Pakistanis face a watchdog's growl
- From: pluto <pluto@xxxxxxxxxxxx>
- Date: Thu, 04 Aug 2005 07:03:12 +0800
http://www.iht.com/articles/2005/08/02/news/pak.php
Pakistanis face a watchdog's growl
By Somini Sengupta The New York Times
WEDNESDAY, AUGUST 3, 2005
PESHAWAR, Pakistan Since it won power in state elections nearly three years
ago, a coalition of radical Islamist parties here has floated a number of
trial balloons in North-West Frontier Province.
First, the parties made it illegal to play music on city buses, but that
seemed to fall flat on its face, and caravans of lurid painted buses today
cruise the streets of Peshawar, tinny pop music pouring out of their
windows.
Then they banned mannequins in shop windows; but shopkeepers shrugged it
off, and here in the capital at least, the mannequins quickly returned to
the bazaar, displaying stiff smiles and shimmering shalwar kameez sets.
The Mutahida Majlis-e-Amal, as the coalition of religious radicals is
called in Urdu, succeeded in closing the two pubs that served alcohol
(officially, only to non-Pakistani Muslims). Their foot soldiers went on a
free-for-all, vandalizing advertising billboards that displayed pictures of
women. They banned musical performances at a government-owned concert hall.
Meanwhile, high unemployment, dysfunctional schools, a dearth of doctors in
the countryside and women dying at alarmingly high rates at childbirth are
problems they have been thus far unable to tackle.
Now, in the latest tussle over the influence of religious radicals over
Pakistani society and politics, the Islamist-led provincial Legislature has
passed a bill that would empower religious police to ensure that the people
of Frontier province comply with "Islamic etiquette and norms" in everyday
life. The authors of the law assure that the hisba - roughly meaning
accountability - police, and a local clerical "ombudsman" to adjudicate,
would use persuasion, not force.
Already, the bill has prompted an outcry against what critics call the
potential Talibanization of the province. Pakistan's president, General
Pervez Musharraf, a self-described moderate Muslim, has spoken against the
bill.
The furor in Frontier province echoes recent efforts in the predominantly
Muslim states of Nigeria to impose sharia, or Islamic law, in criminal
cases. There, like here, hard-line state politicians wrestled with the
federal government over their right to impose laws that clashed with the
federal constitution.
In Pakistan, an Islamic state, sharia, already regulates civil matters like
marriage, divorce and inheritance. But the constitution guarantees personal
freedoms, which critics believe, the hisba law would violate.

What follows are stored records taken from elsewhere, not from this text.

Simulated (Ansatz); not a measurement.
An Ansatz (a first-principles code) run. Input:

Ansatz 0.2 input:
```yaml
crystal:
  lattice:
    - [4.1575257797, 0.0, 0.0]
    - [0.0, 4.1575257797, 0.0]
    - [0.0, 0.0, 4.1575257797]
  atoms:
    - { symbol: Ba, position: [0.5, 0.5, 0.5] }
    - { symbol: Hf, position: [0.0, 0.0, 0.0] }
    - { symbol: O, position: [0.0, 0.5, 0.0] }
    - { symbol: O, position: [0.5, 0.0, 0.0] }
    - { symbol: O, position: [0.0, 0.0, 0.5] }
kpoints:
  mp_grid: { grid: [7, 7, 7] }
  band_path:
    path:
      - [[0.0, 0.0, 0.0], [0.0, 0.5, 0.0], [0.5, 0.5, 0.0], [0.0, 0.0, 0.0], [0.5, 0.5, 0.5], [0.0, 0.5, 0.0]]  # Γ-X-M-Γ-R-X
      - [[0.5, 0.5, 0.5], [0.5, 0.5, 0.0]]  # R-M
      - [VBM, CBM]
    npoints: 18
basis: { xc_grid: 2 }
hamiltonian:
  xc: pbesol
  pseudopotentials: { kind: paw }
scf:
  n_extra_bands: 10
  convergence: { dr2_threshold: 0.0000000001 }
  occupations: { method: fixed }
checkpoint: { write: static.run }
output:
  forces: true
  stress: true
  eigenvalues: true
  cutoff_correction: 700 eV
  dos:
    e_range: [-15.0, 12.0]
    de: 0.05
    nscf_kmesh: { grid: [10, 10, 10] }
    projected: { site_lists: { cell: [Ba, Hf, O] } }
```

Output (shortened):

The most controversial provision of the hisba bill is the appointment of a
"mohtasib," which roughly means ombudsman, in each of the state's 84
counties and districts. The mohtasib would have the power to regulate a
broad spectrum of public and private life, from making sure Muslims offer
daily prayers and children obey their parents to enforcing units of
measurement in the market and prohibiting the traditional practice of
"honor killings."
It would be up to the mohtasib to interpret Islamic "norms in each
locality. He would have a police force at his disposal. There would be no
appeal.
"The law is very clear - the mohtasib does have extraordinary powers to be
judge, jury and executioner," said Bushra Gohar, who runs a nongovernment
organization here that promotes women and children's rights. "No one can
appeal. No one can question.
"I personally find it is a law that is being brought to frighten people."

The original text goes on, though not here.